A senior government adviser is facing calls for his sacking after comparing hard Brexit to appeasing the Nazis in the 1930s.

Lord Andrew Adonis, the Labour peer and ex-minister who now chairs the Government's National Infrastructure Commission, said Britain is in "serious danger" of getting Brexit wrong and his party should push to stay in the EU single market.

“My language is usually pretty subdued in politics," he told The House magazine. "But for anyone with a historical sense – and I’m a historian – recognises that leaving the economic institutions of the European Union, which have guided our destiny as a trading nation for half a century, is a very big step and the importance can’t be overemphasised.

"To my mind, it’s as big a step that we’re taking as a country as decolonisation in the 1950s and 60s and appeasement in the 1930s. We got it right on decolonisation; we got it wrong on appeasement and I think we’re in serious danger of getting it wrong in the way that we leave the EU."

He added: “If we can’t have our cake and eat it then we face a serious relative decline in our living standards compared with France and Germany and I don’t believe the British people will put up with that. So we would, in that event, I believe face a crisis. It may be a crisis played out over quite a number of years – which, after all, is what happened with appeasement – but there will be a crisis.”

Standing by his remarks in a separate interview with the BBC, he said if the country was to do a hard Brexit, "then I do believe this will be the worst mistake this country has made since the 1930s."

Conservative MPs responded by calling for the former Labour transport secretary's dismissal. Former Tory leader Ian Duncan Smith said he was “astonished and appalled”, and found the comments “deeply offensive.”

Peter Bone, the Conservative MP for Wellingborough told The Sun Lord Adonis should be “fired” and Andrew Bridgen, MP for North West Leicestershire said he should be removed “from any advisory role to government.”

His view appears to be in line with the majority of those in the UK. Research by King’s College London, Rand Europe and Cambridge University found that people were more concerned with trade deals with EU and foreign countries than they were on limiting free movement of labour.

Opinion on the single market is divided in the Commons. Labour MP Stephen Kinnock told The Daily Telegraph that at least 15 Conservative MPs are in talks with to prevent a hard Brexit, meaning the Prime Minister’s working parliamentary majority of 12 could be defeated.

Lord Adonis said it was “only a matter of time” before Jeremy Corbyn backs the single market.

However, the Labour leader recently sacked three shadow ministers who wanted to amend the Queen’s Speech to reflect support for keeping Britain in it.

But in a briefing to journalists, the Prime Minister’s spokeswoman refused calls from her colleagues to sack Lord Adonis despite “completely disagreeing” with his comments on Brexit. The spokeswoman added: “Andrew Adonis is not a member of the Government, it’s for him to explain his remarks but the PM as you can imagine disagrees with them.

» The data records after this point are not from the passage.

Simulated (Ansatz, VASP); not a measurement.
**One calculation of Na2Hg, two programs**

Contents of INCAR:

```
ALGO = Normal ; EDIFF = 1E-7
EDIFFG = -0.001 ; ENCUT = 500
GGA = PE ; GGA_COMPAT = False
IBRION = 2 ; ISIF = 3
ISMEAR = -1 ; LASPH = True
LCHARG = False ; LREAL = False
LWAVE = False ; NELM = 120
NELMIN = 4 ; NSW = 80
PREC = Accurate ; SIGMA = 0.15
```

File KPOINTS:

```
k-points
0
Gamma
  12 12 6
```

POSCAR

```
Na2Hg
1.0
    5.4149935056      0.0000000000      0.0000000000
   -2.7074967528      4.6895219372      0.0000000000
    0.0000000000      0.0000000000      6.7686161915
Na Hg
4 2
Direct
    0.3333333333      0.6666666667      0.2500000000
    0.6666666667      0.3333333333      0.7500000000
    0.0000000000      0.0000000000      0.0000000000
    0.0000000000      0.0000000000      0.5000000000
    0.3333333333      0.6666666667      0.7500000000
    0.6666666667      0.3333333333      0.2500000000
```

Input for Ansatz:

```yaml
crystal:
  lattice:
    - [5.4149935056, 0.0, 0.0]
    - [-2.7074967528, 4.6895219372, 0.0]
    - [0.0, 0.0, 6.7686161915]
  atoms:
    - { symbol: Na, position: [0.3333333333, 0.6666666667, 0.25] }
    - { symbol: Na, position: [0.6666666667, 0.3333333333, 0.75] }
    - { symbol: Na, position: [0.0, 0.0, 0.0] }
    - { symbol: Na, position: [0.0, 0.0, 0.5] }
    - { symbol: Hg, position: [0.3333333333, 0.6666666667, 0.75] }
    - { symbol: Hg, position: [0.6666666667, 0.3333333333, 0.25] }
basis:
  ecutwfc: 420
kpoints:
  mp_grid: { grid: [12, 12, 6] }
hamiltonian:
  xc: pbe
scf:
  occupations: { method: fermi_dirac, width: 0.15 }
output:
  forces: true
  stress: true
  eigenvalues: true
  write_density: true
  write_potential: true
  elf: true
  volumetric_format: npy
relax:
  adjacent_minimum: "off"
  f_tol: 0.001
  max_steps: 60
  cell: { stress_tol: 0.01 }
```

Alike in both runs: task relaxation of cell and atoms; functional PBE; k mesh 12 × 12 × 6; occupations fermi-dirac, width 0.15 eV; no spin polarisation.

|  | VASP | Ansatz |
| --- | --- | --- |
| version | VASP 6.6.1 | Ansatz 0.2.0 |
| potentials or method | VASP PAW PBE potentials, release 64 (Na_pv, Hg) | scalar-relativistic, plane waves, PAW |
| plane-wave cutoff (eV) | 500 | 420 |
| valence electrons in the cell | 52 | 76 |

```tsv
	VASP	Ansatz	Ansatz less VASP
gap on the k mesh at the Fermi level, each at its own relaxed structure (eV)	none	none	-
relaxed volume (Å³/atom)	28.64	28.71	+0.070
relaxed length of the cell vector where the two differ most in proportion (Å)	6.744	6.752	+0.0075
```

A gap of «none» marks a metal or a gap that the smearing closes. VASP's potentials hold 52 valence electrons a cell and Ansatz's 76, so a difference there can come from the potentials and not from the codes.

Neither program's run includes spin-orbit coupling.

“He’s not a Conservative peer, his job is to provide independent advice to the Government on infrastructure. It doesn’t have anything to do with the views he expressed on Brexit today. She completely disagrees with those views.”

Asked why the PM sacked Lord Heseltine, the former Deputy Prime Minister, for his outspoken intervention on Brexit, the spokeswoman added: “It’s not comparable. Lord Heseltine is a Conservative peer. Lord Adonis is not a Conservative peer, he is not a member of the Government. He provides advice to the Government on infrastructure.

In March, Lord Heseltine was sacked from five roles as a Government adviser after rebelling on a parliamentary vote in the Lords on Brexit. At the time, he said “sometimes in politics there are issues which transcend party politics”.